Compounding the problem is the dependency of the U.S. and other countries on foreign oil. The U.S. produces about five percent of the world’s petroleum while consuming about 20 percent. Although the U.S. does not buy oil from the most unstable oil-producing regimes, other countries do. When that supply is restricted, those countries turn to our primary suppliers, which drives up prices for everyone. The wave of Middle East uprisings which began in January may be the factor most responsible for the current increase in gasoline prices, felt all over the world. Other significant contributing factors include increased demand from Japan for oil, because of its nuclear plants being out of commission, and ever-increasing demand from fast-growing countries like China and India. Venezuelan president Hugo Chavez justannounced in April that he is hiking taxes on crude oil exports. The U.S. is feeling the pinch even more than other countries due to the debasement of the dollar.

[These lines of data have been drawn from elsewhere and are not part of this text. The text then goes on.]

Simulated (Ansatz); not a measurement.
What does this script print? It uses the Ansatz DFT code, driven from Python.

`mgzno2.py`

Senate Democrats ignore these underlying factors and instead blame the oil companies for high gas prices. They want to slash tax breaks for oil companies, and direct the money instead to alternative fuels, essentially picking winners and losers in the energy industry. Oil companies already pay a higher percentage of their income in taxes, 41.1%, than the average for all other S&P Industrials, 26.5%. Raising taxes on oil companies will not work, because they will just pass the costs along to consumers. Democrats blame the oil companies instead of admitting the higher prices are caused by Middle East turmoil, because then they would have to acknowledge that drilling locally would fix the problem. Environmentalists in the Democrat Party prevent them from selecting the common sense solution of expanding offshore drilling.Senate Democrats also blame Wall Street speculators for driving up the price of gasoline, and the Obama administration has called for an investigation into energy speculators. But consumer reporter John Stossel points out the last time there was an investigation into oil speculators driving up the cost of gas, it uncovered nothing. President Bush commissioned a review by the Commodity Futures Trading Commission in 2008 on the effect speculators had on market prices. The agency found that speculators actually put downward pressure on prices. There is no free market in oil; the government picks and chooses how much oil to drill and which countries to buy oil from. Stossel notes that in the past when government has banned speculation on commodities, such as on onions, it caused the price of that commodity to fluctuate even more.
There are signs that Obama may be figuring out that the Democrats’ proposals won’t work, leaving gas prices high which would hurt his reelection chances. After generally opposing offshore drilling, he is now saying he will speed up oil and gas drilling on public lands and waters in Alaska, along the Atlantic coast and the Gulf of Mexico.
Local drilling will not fix everything. There are not enough reserves for the U.S. to become completely self-sufficient, our energy usage will need to expand into nuclear power, natural gas, or other forms. Windmills and solar power are not feasible options at this time due to their enormous cost. The U.S. also needs to cut back on excessive EPA regulations which drive up the cost of gasoline.
Will Obama flip-flop and expand offshore drilling to aid with his reelection, or cave in to the radical left in his party and continue to blame big oil and investors? Meanwhile, consumers should vote with their pocketbooks and buy more fuel-efficient cars. Is it really necessary to have a large SUV, or would a station wagon accomplish the same purpose?